During this weeks reading of Time Regained I found Proust’s musings on morality and human nature to be quite intriguing. The narrator of Time Regained describes some of his characters as being rather two faced in both their actions and emotions. One character which spring instantly to mind is M. de Charlus(the Barron). M. de Charlus is described multiple times by the narrator to be “at heart -very kind(166).” The narrator believes that the katy exterior which M. de Charlus can some time display is false, and that within him he has no real malice. Yet, some time after the Baron’s death, Marcel discovers a letter of confession from him. The letter days that Morel was right to not come and visit him after their falling out because if he had, he would have killed him: He was, in resisting my appeals, the instrument of divine wisdom, for I was resolved, had he come, that he should not leave my house alive. One of the two of us had to disappear. I had decided to kill him(168).” This information begs the question, was M. de Charlus a good person who pretended to be unkind, or was he a bad person who fooled people like marcel into thinking his snide behavior was all part of an act? Maybe it is neither? Perhaps the point of M. de Charlus is to simply be a caricature of the human condition, and expressed that people can be capable of great kindness and great cruelty. Even Morel, who says that he fears the Baron, and that Marcel does not know him as he does(166), says almost in the same breath “Good heavens, yes! I know he is kind. And Wonderfully considerate, and honest(166).”
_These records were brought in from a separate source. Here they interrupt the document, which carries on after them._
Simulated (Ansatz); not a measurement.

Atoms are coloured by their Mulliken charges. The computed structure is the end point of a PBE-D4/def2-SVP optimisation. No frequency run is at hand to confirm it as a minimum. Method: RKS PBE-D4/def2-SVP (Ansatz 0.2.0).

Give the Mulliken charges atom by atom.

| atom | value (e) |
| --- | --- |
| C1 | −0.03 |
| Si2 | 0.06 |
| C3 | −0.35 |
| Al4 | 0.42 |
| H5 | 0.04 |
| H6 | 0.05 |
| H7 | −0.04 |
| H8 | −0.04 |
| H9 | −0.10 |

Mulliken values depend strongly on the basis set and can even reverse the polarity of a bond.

The irony in the moral contradictions of people is perhaps the most explicit in the brothel scene of Time Regained. The young men working at the brothel take on the role of criminal for the pleasure of their customers, who are aroused and delighted at the idea that they are fraternising with a murderer or thief, but becomes outraged at the idea that such men could tell a lie, namely the lie that they are criminals. “The client, in his naivety, is astounded, for with his arbitrary conception of the gigolo, while he gets a thrill of delight from the numerous murders of which he believes him to be guilty, he is horrified by any simple contradiction or lie which he detects in his words(195).”
On a grander scale, the narrator points out the peculiarities in how people weigh different moral values. On page 204 of Time Regained the narrator looks at how patriotism might be compared to sexual virtue: “There was a page-boy from a hotel who was absolutely terrified because of all the money the Baron offered him if he would go to his house! …The boy, who in fact only cares about women, was reassured when he understood what was wanted of him. Hearing all these promises of money, he had taken the baron for a spy. And he was greatly relieved when he realized that he was being asked to sell not his country but his body, is is possibly not a more moral thing to do, but less dangerous, and in any case easier.” In this selection of reading it is safe to say that sexual deviance(according to the period), though still considered wrong, was not nearly as heinous an act as betraying one’s country. The greater danger of treason insinuates that moral responsibilities toward one’s country trump moral responsibilities to the self.
Francoise, Marcel’s servant, is also contradictory in her display of moral character. The clearest example I can come up with is her display of compassion. Francoise is intense in her display of empathy and compassion when the victim of a cruel world is not within her presence, and “she parades her grief(229).” Yet, when the suffering individual is in her presence, she displays and air of disdain. At the death of Robert Francoise, who hadn’t thought much of him in life, “descanted upon the memory of the dead man with frenzied threnodies and lamentations(229).” When given the opportunity to put her sympathy for the dead to some use, by comforting marcel, she instead becomes uncomfortable and turns away from him. The narrator claims this is not a trait significant to Francoise, but to many “emotional people.” Her behavior reminds me of a quote from page 154 of the book when Marcel is discussing the possible destruction of a statute which M. de Charlus describes as an “affirmation of faith and energy.” Marcel corrects him: “You mean it’s symbol, Monsieur, and I adore certain symbols no less than you do. But it would be absurd to sacrifice to the symbol the reality that it symbolizes.” This is what I would say Francoise is doing, she puts all her energy into projecting the appearance of empathy, but when it is time to put it into action, she is cold and aloof.
The idea of sacrificing reality to the symbol may be a problem as universal as having a conflicted sense of morality. I do not believe that these are new problems, but I can not help but wonder if the rise of the middle class, which during lecture has been described as the dawn of “keeping up appearances,” might have exacerbated our sense that moral symbolism was more important than moral reality.